Bereaved parents and special occasions

It doesn’t matter what time of year we loss our child sooner or later we have to deal with family events, our daughter or son’s birthday and the totally unavoidable heartache of Christmas without them. So, how do we do this?
I’m not going to say that it will be easy or just grit your teeth and get on with it. What I would say is don’t make it harder for yourself than it will be. By this I mean don’t plan to have a big celebration, even if you have always been the organiser, hand over the reins to someone else and if on the day you don’t want to go then you can choose not to. Yes, people might not understand why you don’t wish to be all happy and jolly – it’s amazing how soon even our closest friends and family forget the aching void in our hearts – however, they will have to be grown up about your decision and respect it.
Over time we will learn how we wish to confront these times you would rather not. What I might suggest could help you but each of us needs to go at our own pace and what helped me could be completely wrong for you.

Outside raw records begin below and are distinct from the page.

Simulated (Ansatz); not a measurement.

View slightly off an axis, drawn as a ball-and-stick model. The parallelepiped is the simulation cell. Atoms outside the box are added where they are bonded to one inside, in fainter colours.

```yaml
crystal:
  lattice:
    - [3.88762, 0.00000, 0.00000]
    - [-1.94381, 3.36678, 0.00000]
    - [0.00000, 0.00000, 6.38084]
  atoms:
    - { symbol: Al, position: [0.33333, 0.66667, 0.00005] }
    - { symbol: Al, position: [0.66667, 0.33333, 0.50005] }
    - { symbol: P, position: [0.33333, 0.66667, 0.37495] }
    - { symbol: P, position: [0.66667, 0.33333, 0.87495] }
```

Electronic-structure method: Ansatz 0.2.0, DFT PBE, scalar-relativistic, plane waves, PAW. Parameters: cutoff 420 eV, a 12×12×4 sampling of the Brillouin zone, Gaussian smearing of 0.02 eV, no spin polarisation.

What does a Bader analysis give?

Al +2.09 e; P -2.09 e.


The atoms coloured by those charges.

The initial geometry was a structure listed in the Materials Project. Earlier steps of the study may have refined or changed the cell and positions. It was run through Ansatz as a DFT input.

During that first excruciating year many of us have little recall of what we did or understand how we managed to survive it. Yet we come to realise, ‘yes, I did manage so perhaps I can find a way to help myself’.
In her book, ‘One Step at a Time / Mourning a Child’ author and bereaved parent, Betty Madill writes about how she was able to deal with the loss of her daughter. Her sources were her Christian faith, The Compassionate Friends, meeting ot8her bereaved parents and writing.